Source: The Canadian Press

Canada’s economy will remain in the slow growth lane with accompanying high unemployment for the next year and a half, says a new forecast from one of Canada’s leading commercial banks.

Toronto-Dominion Bank says Canada is facing several headwinds that will keep the economy from returning to robust growth.

In a new paper, TD economists say the average 4.3% growth rate bump since the fall cannot be sustained, and growth will slow to 1.5% in the current quarter and 2% in the last three months of the year.

That crawl speed will continue next year as well at 2%, well below the Bank of Canada’s 2.9% estimate.

Meanwhile, TD’s economists say the unemployment rate will hover around the current elevated 8% throughout the period. They see the jobless rate rising to 8.2% at the end of this year and only edging down to 7.8% by the end of 2011.

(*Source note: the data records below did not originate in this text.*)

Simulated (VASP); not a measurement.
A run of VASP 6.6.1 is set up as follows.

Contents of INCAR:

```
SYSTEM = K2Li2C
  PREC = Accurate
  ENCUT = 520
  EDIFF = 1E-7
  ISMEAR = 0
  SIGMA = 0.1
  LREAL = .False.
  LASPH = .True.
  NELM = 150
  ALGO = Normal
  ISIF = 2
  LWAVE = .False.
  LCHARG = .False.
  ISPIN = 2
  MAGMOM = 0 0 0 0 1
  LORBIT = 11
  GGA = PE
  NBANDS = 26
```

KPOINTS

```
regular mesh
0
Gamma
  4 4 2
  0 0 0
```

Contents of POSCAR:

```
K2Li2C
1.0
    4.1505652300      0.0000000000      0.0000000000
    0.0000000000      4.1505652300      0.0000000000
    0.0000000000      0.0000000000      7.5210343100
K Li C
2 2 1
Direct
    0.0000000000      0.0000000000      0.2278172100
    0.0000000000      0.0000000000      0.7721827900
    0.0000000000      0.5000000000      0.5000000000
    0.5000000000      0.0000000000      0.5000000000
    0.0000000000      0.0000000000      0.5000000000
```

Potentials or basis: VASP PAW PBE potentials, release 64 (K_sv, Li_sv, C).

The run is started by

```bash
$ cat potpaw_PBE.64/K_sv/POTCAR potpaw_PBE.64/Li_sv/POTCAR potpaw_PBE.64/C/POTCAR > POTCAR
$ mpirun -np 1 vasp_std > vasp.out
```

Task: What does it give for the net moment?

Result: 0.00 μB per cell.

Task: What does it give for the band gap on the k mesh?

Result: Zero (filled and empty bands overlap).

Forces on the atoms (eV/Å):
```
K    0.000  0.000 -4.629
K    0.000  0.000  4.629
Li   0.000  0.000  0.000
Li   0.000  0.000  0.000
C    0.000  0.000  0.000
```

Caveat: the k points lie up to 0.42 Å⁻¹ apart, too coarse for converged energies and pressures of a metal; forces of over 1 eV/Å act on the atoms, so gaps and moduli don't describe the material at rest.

The economy has created more than 400,000 new jobs since last July, recouping all losses suffered in the recession. But Canada’s population has since grown and about 400,000 more Canadians have joined the ranks of the officially unemployed.

“Given the reasonable good early stages of the recovery, this is a bit of a disappointment,” said Derek Burleton, TD’s deputy chief economist.

“But to some extent this reflects a lot of spending brought forward (earlier in the recovery) . . . there’s no pent-up demand left,” Burleton said.

Finance Minister Jim Flaherty took a more upbeat tone, saying the $47-billion, two-year stimulus plan is showing results.

“The plan works. Our unemployment rate is much better than that in the United States, and that hasn’t been true for generations,” he said in Calgary on Thursday.

“We have lots of funding flowing right now as we stand here, across Canada, to projects all over the country.”

The TD economists cite four major reasons for the dampened expectations — the weaker than expected U.S. recovery, the cooling Canadian housing market, tapped out consumers and the winding down of both government fiscal stimulus and the central bank’s monetary stimulus.

The forecast does see the economy regaining some strength in 2012, when gross domestic product gains will average 2.8% and the unemployment rate is expected to drop to 7.3%.

The new projections are about half a percentage point below the bank’s previous forecast — and about a full point below the Bank of Canada’s July estimates — but the economists say the global outlook, particularly in the United States, has darkened.

Bank of Canada governor Mark Carney has said he will also downgrade his growth projections at the next interest rate setting in October.

If there is a bright side to the report, it’s that it does not envisage the slowdown to be so sharp as to plunge Canada into a double-dip recession.

But Burleton conceded the risks to the recovery, particularly in the U.S., have grown and that a second recession in the next year or so can’t be ruled out.

At a news conference Thursday morning, Conservative House leader John Baird also called the recovery “fragile,” saying the economy and job creation would be the government’s top priority when Parliament resumes Monday.

However, it is unclear how the government intends to intervene if growth is as slow as the TD projects.

Flaherty has ruled out a second round of stimulus when the current two-year, $47-billion boost ends at the end of next March. But Baird appeared to open the door to maintaining federal funding on construction projects that fail to come in on time.

In an interview, economist Finn Poschmann of the C.D. Howe Institute said the case for continued public stimulus is no longer valid.

“We’re no longer in recession, so it’s time to slow down or we could really get into trouble (over deficits),” he said.

The Bank of Canada began withdrawing monetary stimulus in June, when it hiked interest rates for the first time in over a year. Last week, the central bank raised the trendsetting rate for the third consecutive scheduled session to 1%.

Analysts are divided whether governor Carney will continue to hike rates at the next meeting in October, or take a pause.